JERUSALEM (AFP) – Israel is poised to approve incentives for buyers of nearly 1,000 new homes in annexed east Jerusalem despite a major US push to revive peace talks, reports said on Sunday.
The plan, which will offer prospective buyers a huge discount on 930 new homes to be built in Har Homa, will be discussed by Jerusalem municipality's finance committee on Monday, army radio and the Maariv newspaper reported.
The reports emerged as US Secretary of State John Kerry was wrapping up an intensive four days of shuttle diplomacy toing and froing between Israeli Prime Minister Benjamin Netanyahu and Palestinian president Mahmud Abbas in a bid to coax them back to direct negotiations.

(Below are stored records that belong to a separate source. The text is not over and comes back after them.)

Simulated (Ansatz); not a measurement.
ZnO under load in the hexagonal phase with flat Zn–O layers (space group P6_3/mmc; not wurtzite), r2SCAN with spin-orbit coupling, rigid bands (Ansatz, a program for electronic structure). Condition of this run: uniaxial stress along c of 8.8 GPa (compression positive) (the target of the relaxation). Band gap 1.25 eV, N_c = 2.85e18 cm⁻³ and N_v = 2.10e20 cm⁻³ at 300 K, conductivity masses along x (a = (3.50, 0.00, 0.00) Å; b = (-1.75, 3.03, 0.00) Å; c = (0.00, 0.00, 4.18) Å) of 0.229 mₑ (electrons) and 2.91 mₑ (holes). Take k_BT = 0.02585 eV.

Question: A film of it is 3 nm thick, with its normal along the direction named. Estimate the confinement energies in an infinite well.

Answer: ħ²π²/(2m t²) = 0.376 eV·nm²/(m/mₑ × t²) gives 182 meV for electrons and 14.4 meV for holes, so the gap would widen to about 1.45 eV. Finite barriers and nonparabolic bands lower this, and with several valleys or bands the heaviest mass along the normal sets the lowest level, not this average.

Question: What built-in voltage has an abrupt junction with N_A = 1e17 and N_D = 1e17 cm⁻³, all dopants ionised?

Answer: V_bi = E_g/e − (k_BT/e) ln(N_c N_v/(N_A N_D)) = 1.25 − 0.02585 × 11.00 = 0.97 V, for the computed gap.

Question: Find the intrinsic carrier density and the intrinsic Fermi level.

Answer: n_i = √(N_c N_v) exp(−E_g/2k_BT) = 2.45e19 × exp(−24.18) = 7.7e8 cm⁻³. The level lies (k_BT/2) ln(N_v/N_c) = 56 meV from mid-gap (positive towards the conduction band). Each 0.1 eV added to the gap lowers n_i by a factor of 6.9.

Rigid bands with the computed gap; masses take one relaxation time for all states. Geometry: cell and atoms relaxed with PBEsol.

If approved, the plan will lower the price of each new home by 100,000 shekels ($27,500 or 21,000 euros) in a move which will be funded by the housing ministry.
Har Homa is located on east Jerusalem's southern outskirts, and construction there is likely to have a serious impact on the sector's boundary with the rest of the West Bank, analysts say.
Last week, on the eve of Kerry's arrival, the municipal planning committee granted final approval for a further 69 new homes in another area of Har Homa.
The plan to build more than 900 houses in Har Homa was approved in 2011, with tenders issued and construction companies waiting in the wings to start work, but it has been on hold because of its sensitivity, Maariv said.
Jerusalem councillor Elisha Peleg, a member of Netanyahu's rightwing Likud party, made no effort to hide his delight.
"The temporary suspension of construction in east Jerusalem is over, despite the visit of Secretary of State Kerry," he told army radio.
"There is no reason to halt construction any more, because it is now proved that stopping construction in east Jerusalem has not brought about a renewal of negotiations with the Palestinians but has caused a severe shortage of housing," he said.
The reports were not well received in Ramallah, where chief Palestinian negotiator Saeb Erakat said it proved how serious Israel was about restarting talks.
"This is Netanyahu's response to everything Kerry said, to his ideas and to all his efforts," he told AFP, noting that the news emerged "before Kerry wraps up his tour".
"We on the Palestinian side tried every possible effort to help Kerry succeed, but it is obvious today... that Netanyahu is putting 930 obstacles in front of Secretary Kerry's efforts," he charged.
"Netanyahu alone is responsible for ruining Kerry's efforts and trying to abort his mission and destroying the two-state solution which is supported by the entire international community."
Earlier this month, Housing Minister Uri Ariel, himself a hardline settler, implied that there had been a de facto freeze on new housing projects in the West Bank including east Jerusalem since the start of the year.
And in May, settlement watchdog Peace Now said that no new tenders had been issued for West Bank homes as press reports suggested Netanyahu had agreed to "rein in" construction to help Kerry's efforts.
Israel seized east Jerusalem during the 1967 Six-Day War and later annexed it in a move never accepted by the international community. It does not see construction there as settlement building.
But the Palestinians want east Jerusalem as the capital of their future state.
They have said they will not return to direct talks unless Israel completely halts settlement construction and accepts the 1967 lines as the basis for negotiations.
Although Israel has expressed a willingness to talk, it has insisted it would only do so if there were no such "preconditions".